Finance Minister Muhammad Aurangzeb, after meeting IMF chief Kristalina Georgieva in Washington, was unusually candid. “This will put a dent in our GDP growth number,” he said, acknowledging that recent floods had crippled agriculture and trade. He projected growth between 3.5 and four per cent; a sober admission of an economy wounded by climate and constrained by debt. The floods have already cost between three and five billion dollars, destroying cotton fields across Punjab and Sindh and forcing mills to double import orders. What is being called macroeconomic stabilisation now resembles little more than a managed retreat.
The IMF’s praise, as always, comes with fine print. The Fund warns of rising pension and health expenditures and a tax base too narrow to sustain reform. Public debt still exceeds seventy per cent of GDP, while interest payments devour nearly half of all revenue. Each quarterly review brings another infusion of credit and another tightening of the fiscal noose. Inflation may have slowed, but it continues to erode wages faster than growth can replace them.
Islamabad speaks of privatisation, green investment, and digital expansion, and of drawing partners like China and Saudi Arabia into fresh commitments. The ambition is commendable, yet the risk is immense. Political instability keeps erasing whatever progress the technocrats make. Street protests, coalition quarrels, and provincial distrust remain the invisible taxes that no economy can afford.

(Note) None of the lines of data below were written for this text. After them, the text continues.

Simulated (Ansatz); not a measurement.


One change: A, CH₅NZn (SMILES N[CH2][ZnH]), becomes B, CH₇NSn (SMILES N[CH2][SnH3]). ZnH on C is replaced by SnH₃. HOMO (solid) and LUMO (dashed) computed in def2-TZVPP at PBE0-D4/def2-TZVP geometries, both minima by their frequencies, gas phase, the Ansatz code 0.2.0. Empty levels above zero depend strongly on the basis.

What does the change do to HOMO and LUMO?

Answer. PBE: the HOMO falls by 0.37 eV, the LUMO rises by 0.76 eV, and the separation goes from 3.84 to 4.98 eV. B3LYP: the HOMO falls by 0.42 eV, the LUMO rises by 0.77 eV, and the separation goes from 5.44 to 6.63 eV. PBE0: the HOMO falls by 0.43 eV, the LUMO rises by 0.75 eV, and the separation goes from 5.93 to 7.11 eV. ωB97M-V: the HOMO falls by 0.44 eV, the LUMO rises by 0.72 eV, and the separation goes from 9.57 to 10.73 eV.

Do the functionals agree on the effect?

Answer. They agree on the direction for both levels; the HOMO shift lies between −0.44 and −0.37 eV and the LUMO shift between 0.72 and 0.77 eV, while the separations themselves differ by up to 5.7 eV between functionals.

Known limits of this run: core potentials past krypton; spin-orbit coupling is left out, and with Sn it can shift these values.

This IMF agreement is not a sign of recovery. It is a pause between crises. What Pakistan needs is not another negotiation abroad but credibility at home; a tax system that includes the powerful, a state that protects its citizens before borrowing to rebuild, and a political class that governs beyond the news cycle. It is encouraging to see policymakers choose candour over slogans. The next step is courage. The kind that reforms rather than reacts and that builds rather than borrows. Without it, every course correction will end where the last one began.